Legal Aid Cuts: Devastating and Short-sighted

 

by Cheryl Milne

Devastating and short-sighted. These are the words that immediately come to mind in response to last week’s announcement that the Legal Aid Ontario budget would be cut by approximately 30% starting with the immediate end to funding for legal services to refugee claimants and immigrants.

To be clear, these are not cuts to lawyers, they are cuts to access to justice for some of the most vulnerable and neediest in our province. Attorney General Caroline Mulroney attempted to justify some of the cuts by citing a statistic that the number of people served by Legal Aid Ontario has dropped 10% over the past several years. But it should be clear to all that this is misleading. The income cut-offs for eligibility for legal aid funding has consistently fallen behind the cost of living so that fewer and fewer people qualify for legal aid funding. Further, any attempt to evaluate the benefit of legal aid must use more sophisticated methods than simply counting heads. As has been noted by other commentators, funding taken away from legal aid leads to increases in other government expenditures, including the costs of increased inefficiency in our justice system, as well as the devastating human toll of homelessness, family breakdowns and unjust incarceration.

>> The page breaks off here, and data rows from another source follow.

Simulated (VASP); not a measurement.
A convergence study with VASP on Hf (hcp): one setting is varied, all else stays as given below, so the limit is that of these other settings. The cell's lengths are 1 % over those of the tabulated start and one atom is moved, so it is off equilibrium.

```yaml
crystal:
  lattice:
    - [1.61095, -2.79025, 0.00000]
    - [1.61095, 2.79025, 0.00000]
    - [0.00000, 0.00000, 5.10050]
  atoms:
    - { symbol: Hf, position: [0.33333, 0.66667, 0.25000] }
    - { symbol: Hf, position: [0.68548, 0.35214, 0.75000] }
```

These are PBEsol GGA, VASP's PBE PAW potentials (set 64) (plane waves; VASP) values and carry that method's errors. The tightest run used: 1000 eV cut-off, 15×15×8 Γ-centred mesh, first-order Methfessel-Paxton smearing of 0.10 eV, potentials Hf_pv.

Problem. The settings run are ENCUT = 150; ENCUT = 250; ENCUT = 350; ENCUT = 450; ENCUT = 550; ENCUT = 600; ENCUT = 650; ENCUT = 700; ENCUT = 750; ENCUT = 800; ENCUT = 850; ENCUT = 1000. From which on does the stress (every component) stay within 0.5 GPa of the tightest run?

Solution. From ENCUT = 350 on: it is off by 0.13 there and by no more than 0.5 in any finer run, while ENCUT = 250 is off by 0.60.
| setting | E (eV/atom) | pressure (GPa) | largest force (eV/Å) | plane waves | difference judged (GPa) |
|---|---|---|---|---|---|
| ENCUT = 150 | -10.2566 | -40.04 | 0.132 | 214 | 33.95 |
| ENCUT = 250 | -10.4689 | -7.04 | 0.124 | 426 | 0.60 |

Will these cuts infringe constitutional rights? The Charter and Supreme Court decisions have established the right to state funded counsel within the context of criminal prosecutions and state intrusion in the family through the removal of children in child protection proceedings. Legal Aid funding has generally provided the resources when it is clear the individual is unable to pay. But many in the system would say that it has done so inadequately. Child protection counsel decry the small amounts of time allocated by Legal Aid Ontario to representation of families caught up in the child welfare system. Indeed, to maintain the requisite professional competence in representing clients in this area, lawyers routinely spend unpaid hours working on these files. Similarly, the criminal defence bar has long advocated for more realistic funding for criminal files, with many lawyers reducing the number of legal aid cases they take on because of the simple need to earn a living. These cuts threaten the ability of the government to live up to its constitutional obligations while potentially decimating the funding for other critical areas of legal representation for the poor and vulnerable in Ontario.

The most devastating immediate impact is the end to legal aid for immigrants and refugee claimants without warning. Clearly, the provincial government sees this as a political football that it is kicking to the federal government because, “of course”, they are the cause of the immigration crisis in the province. In fact, there is no crisis and to characterize this as wholly a federal responsibility fails to understand the impact of immigration, more frequently positive than negative, on the province as a whole. Will this lead to constitutional arguments under section 7 of the Charter in favour of funded legal services? Perhaps. It might end up being that the federal Department of Justice must pay, but to leave people stranded without representation without warning and without consultation is both heartless and bad policy. People will be deported to face persecution, torture and possibly death. Individuals will languish in immigration detention without proper representation in a detention review system that continues to be in need of serious overhaul. And that is on all of us.

We cannot choose to be citizens of the Province of Ontario and not citizens of Canada when it suits. We are all responsible for this and need to hold our representatives accountable for what the aftermath of these cuts will be for everyone.